Mr Mark Durkan, the SDLP leader and Northern Ireland's Deputy First Minister, is not in favour of setting a fresh date or deadline for the completion of paramilitary decommissioning.
He made this clear in London last night before his first one-to-one meeting with the British Prime Minister, Mr Tony Blair, since he succeeded Mr John Hume and Mr Seamus Mallon in the leadership of his party and in the Stormont Assembly.
Commenting on a report in yesterday's Irish Times, Mr Durkan repeated his support for an implementation committee among the pro-agreement parties - as proposed during the Weston Park talks last July - which could hear reports from Gen John de Chastelain "as part of a decommissioning process".
However, he made it clear that if Mr David Trimble, the Ulster Unionist leader and First Minister, was seeking "to project onto that" a new deadline or timetable for the completion of disarmament, that was not what he had envisaged.

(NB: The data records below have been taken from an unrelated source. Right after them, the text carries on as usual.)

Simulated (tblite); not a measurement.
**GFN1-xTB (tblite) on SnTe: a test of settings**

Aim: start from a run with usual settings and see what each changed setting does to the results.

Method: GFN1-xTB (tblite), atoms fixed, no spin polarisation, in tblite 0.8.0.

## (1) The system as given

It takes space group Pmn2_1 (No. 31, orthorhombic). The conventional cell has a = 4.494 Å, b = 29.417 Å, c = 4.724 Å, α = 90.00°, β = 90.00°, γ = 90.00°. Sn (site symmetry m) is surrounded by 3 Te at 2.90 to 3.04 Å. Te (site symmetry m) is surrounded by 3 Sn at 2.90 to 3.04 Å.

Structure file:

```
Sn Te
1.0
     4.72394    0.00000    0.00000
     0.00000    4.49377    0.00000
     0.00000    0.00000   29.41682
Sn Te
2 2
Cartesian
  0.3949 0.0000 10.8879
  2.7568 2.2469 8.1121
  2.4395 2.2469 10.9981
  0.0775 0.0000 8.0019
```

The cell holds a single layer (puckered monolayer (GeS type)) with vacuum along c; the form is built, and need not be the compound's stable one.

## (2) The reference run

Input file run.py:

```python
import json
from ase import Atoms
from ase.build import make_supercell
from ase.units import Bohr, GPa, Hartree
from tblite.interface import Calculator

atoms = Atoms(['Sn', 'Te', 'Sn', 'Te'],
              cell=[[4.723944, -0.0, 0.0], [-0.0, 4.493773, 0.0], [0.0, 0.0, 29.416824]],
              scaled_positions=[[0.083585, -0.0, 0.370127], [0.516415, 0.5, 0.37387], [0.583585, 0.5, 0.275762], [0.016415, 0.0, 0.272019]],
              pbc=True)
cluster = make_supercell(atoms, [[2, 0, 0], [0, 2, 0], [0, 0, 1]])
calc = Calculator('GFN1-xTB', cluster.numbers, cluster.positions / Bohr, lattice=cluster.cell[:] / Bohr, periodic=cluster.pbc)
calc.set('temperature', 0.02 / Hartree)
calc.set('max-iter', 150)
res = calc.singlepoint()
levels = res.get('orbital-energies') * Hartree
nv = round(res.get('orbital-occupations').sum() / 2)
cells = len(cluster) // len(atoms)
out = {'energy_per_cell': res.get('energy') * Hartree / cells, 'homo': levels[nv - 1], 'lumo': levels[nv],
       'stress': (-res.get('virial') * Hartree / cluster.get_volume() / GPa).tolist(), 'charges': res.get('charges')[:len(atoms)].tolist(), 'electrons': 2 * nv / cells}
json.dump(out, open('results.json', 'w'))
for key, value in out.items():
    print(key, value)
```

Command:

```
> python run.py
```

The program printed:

Mr Durkan's clarification followed the disclosure of the terms of Mr Trimble's appeal for backing at Saturday's meeting of the ruling Ulster Unionist Council for his strategy to achieve full paramilitary disarmament.
As Mr Durkan met Mr Blair ahead of tomorrow's meeting of the British Irish Council in Dublin, it was clear the SDLP and the British government hoped Mr Trimble would be able to survive Saturday's challenge without commitment to any fresh deadline or to resignation should progress not be sustained according to a unionist-set timetable.